From: Dave Chinner <david@fromorbit.com>
To: Jan Kara <jack@suse.cz>
Cc: linux-xfs@vger.kernel.org
Subject: Re: [PATCH RFC] xfs: Don't hold XFS_ILOCK_SHARED over log force during fsync
Date: Wed, 17 Sep 2025 07:32:11 +1000 [thread overview]
Message-ID: <aMnXW_sEk_wTPnvB@dread.disaster.area> (raw)
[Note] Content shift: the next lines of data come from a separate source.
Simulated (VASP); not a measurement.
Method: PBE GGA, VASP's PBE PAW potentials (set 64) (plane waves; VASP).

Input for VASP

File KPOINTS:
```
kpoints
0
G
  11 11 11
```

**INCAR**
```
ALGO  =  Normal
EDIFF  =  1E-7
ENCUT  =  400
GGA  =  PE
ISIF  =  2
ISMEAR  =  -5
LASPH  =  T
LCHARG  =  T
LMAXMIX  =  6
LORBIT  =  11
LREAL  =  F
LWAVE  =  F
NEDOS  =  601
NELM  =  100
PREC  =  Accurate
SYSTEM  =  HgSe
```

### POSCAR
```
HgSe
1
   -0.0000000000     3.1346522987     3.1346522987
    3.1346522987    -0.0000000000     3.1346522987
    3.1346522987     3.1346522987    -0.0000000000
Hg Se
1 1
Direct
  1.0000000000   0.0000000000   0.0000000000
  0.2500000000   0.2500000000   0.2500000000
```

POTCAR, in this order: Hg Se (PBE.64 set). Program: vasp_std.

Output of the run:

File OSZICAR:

In-Reply-To: <vpsyvzbupclvb76axyzytms5rh5yzubcyj5l5h2iwpk3d7xf6a@dw6pemmdfcka>
On Tue, Sep 16, 2025 at 03:32:42PM +0200, Jan Kara wrote:
> On Tue 16-09-25 16:15:32, Dave Chinner wrote:
> > On Thu, Sep 11, 2025 at 10:59:15AM +1000, Dave Chinner wrote:
> > > i.e. if we clear the commit sequences on last unpin (i.e. in
> > > xfs_inode_item_unpin) then an item that is not in the CIL (and so
> > > doesn't have dirty metadata) will have no associated commit
> > > sequence number set.
> > >
> > > Hence if ili_datasync_commit_seq is non-zero, then by definition the
> > > inode must be pinned and has been dirtied for datasync purposes.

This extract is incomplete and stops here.